There is considerable controversy in the Theravadan world as to how difficult it is to achieve jhana. This controversy is sometimes jokingly referred to as Jhana Heavy vs. Jhana Light. Jhana Light means that something like half of a group in a 10 day retreat should be able to achieve jhana. Still no small thing, but not exactly Mt. Everest. Bhante Sujato joking refers to this kind of jhana as Banana Jhana (it rhymes better with an Australian accent). Jhana Heavy is something that can only be achieved by someone with either amazing kamma or with incredibly intense practice. Nothing less than total dedication. Only a tiny fraction of lay people could ever hope to achieve Jhana Heavy.
So just how difficult is it to get into jhana? Bhikkhu Analayo in From Grasping to Emptiness wrote (note that the jhanas are sometimes translated as Absorptions):
Another significant indication related to the nature of absorption can also be gathered from the Upakkilesa-sutta. According to its account, before his awakening the Buddha had to make quite an effort in order to overcome a whole series of obstructions until he was able to attain the first absorption (MN III 157). This suggests the first absorption to be a state of mind reached only after prolonged practice and requiring considerable meditative expertise.
This impression is confirmed by turning to the cases of Anuruddha and Mahāmoggallāna. In the case of each of these two chief disciples the personal intervention of the Buddha was required for them to be able to attain and stabilize the first absorption (MN III 157 and SN IV 263). If Anuruddha and Mahāmoggallāna, who later on were reckoned as outstanding among the Buddha’s disciples for their concentrative abilities (AN I 23), had such difficulties, then it can safely be concluded that the first absorption stands for a level of concentration that requires considerable meditative training.
Later in From Grasping to Emptiness Bhikkhu Analayo points out that according to the suttas:
…during the first absorption it is impossible to speak (SN IV 217), and the hearing of sounds is an obstruction to its attainment (AN V 135). With the first absorption one has gone beyond Māra’s vision (MN I 159), having reached the end of the world of the senses (AN IV 430). These passages confirm that the first absorption is indeed a state during which the mind is “absorbed” in deep concentration.
This to me is not a slam dunk case for Jhana Heavy, but it is pretty compelling.
By the way, if you listen to most meditators, especially monastics, you might notice that they rarely come out and say, “Well, I’ve done fourth jhana and it’s like this.” The reason is that monks and nuns are not allowed to discuss their meditative attainments with laypeople. It is right there in the monastic code. So they either discuss it in general terms or just refer to the suttas. There is no such rule about lay people, but it is still probably better not to blab about your interior states to just anyone. Keep it for teachers or very close dhamma friends. That’s my policy.

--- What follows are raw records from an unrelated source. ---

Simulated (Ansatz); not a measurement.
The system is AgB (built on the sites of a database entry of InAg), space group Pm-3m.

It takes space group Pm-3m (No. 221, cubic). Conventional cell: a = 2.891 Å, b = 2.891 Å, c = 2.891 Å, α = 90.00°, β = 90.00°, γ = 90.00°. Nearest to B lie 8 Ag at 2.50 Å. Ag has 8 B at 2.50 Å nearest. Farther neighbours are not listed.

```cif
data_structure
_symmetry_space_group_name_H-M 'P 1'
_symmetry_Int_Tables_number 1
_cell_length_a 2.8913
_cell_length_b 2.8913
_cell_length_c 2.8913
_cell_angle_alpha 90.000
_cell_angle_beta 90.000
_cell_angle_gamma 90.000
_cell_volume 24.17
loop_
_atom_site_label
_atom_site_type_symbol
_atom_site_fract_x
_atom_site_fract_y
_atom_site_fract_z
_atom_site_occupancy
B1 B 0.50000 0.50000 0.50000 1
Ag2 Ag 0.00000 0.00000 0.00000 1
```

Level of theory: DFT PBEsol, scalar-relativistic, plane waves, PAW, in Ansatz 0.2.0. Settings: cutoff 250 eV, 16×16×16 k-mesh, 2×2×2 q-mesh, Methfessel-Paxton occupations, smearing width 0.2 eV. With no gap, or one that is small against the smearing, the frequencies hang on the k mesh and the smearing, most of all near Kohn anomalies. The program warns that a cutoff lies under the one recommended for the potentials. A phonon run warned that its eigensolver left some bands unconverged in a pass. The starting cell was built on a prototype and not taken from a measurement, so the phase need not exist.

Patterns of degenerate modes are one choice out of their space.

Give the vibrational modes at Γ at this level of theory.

One important debate here is the meaning of Vitakka and Vicara. First, a dictionary definition:
Vitakka: Directed thought. In meditation, vitakka is the mental factor by which one’s attention is applied to the chosen meditation object. Vitakka and its companion factor vicāra reach full maturity upon the development of the first level of jhāna.
Vicara: Evaluation; sustained thought. In meditation, vicāra is the mental factor that allows one’s attention to shift and move about in relation to the chosen meditation object. Vicāra and its companion factor vitakka reach full maturity upon the development of the first level of jhāna.
-from Access to Insight
As I was working on this I found a newer article by the great Buddhist teacher and scholar Bhante Sujato on his blog: Why Vitakka Doesn’t Mean Thinking in Jhana.
Here’s the short version: in normal speech, Vitakka means directed thought and Vicara means sustained thought. I direct my mind to think about this blog post, then I hold my attention to the work of thinking about this blog post. These terms are used this way many times in the suttas.
In Bhikkhu Ñánamoli’s translation of the Visudimagga, the are explained like this: “Applied thought is like the hand that grips firmly and sustained thought is like the hand that rubs, when one grips a tarnished metal dish firmly with one hand and rubs it with powder and oil and a woollen pad with the other hand. Likewise, when a potter has spun his wheel with a stroke on the stick and is making a dish, his supporting hand is like applied thought andhis hand that moves back and forth is like sustained thought. Likewise, when one is drawing a circle, the pin that stays fixed down in the centre is like applied thought, which directs onto the object, and the pin that revolves round it is like sustained thought, which continuously presses.
Where things get tricky, is that Vitakka-Vicara are two of the factors of the first jhana.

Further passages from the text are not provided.